Notice that ''`decodeSA` is not part of the TCB''. Clients can freely write code like `decodeSA` and be sure that it is type-safe.
= Polymorphism and serialisation =
Some motivation for polymorphic static pointers can be found at https://ghc.haskell.org/trac/ghc/wiki/StaticPointers/NeedForPolymorphism .
For this section I'll revert to the un-generalised single-parameter `StaticPtr`.
== Parametric polymorphism ==
Consider these definitions:
{{{
rs1 :: Static ([Int] -> [Int])
rs1 = static reverse
rs2 :: Static ([Bool] -> [Bool])
rs2 = static reverse
rs3 :: forall a. Typeable a => Static ([a] -> [a])
rs3 = static reverse
}}}
The first two are clearly fine. The SPT will get one row for each of the two monomorphic calls to reverse, one with a `TypeRep` of `[Int] -> [Int]` and one with a `TypeRep` of `[Bool] -> [Bool]`.
But ''both will have the same code pointer'', namely the code for the polymorpic `reverse` function. Could we share just one `StaticName` for all instantiations of `reverse`, perhaps including `rs3` as well?
I think we can. The story would be this:
* The SPT has a row for `reverse`, containing
* The `StaticName` for `reverse`
* A pointer to the code for `reverse` (or, more precisely, its static closure).

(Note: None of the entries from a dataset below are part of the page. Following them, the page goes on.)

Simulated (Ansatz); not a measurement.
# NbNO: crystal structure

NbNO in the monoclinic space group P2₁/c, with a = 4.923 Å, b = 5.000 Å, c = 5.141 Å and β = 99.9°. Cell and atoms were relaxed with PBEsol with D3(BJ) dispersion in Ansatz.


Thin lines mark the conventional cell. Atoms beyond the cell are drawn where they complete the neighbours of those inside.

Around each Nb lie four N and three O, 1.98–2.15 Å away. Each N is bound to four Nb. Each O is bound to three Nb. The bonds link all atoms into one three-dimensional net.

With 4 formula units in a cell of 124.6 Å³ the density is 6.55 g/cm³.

* A function of type `TypeRep -> TypeRep` that, given the `TypeRep` for `a` returns a `TypeRep` for `[a] -> [a]`.
* When we serialise a `StaticPtr` we send
* The `StaticName` of the (polymorphic) function
* A list of the `TypeRep`s of the type arguments of the function
* The rule for `static ` becomes this: the free ''term'' variables `` must all be top level, but it may have free ''type'' variables, provided they are all `Typeable`.
All of this is part of the TCB, of course.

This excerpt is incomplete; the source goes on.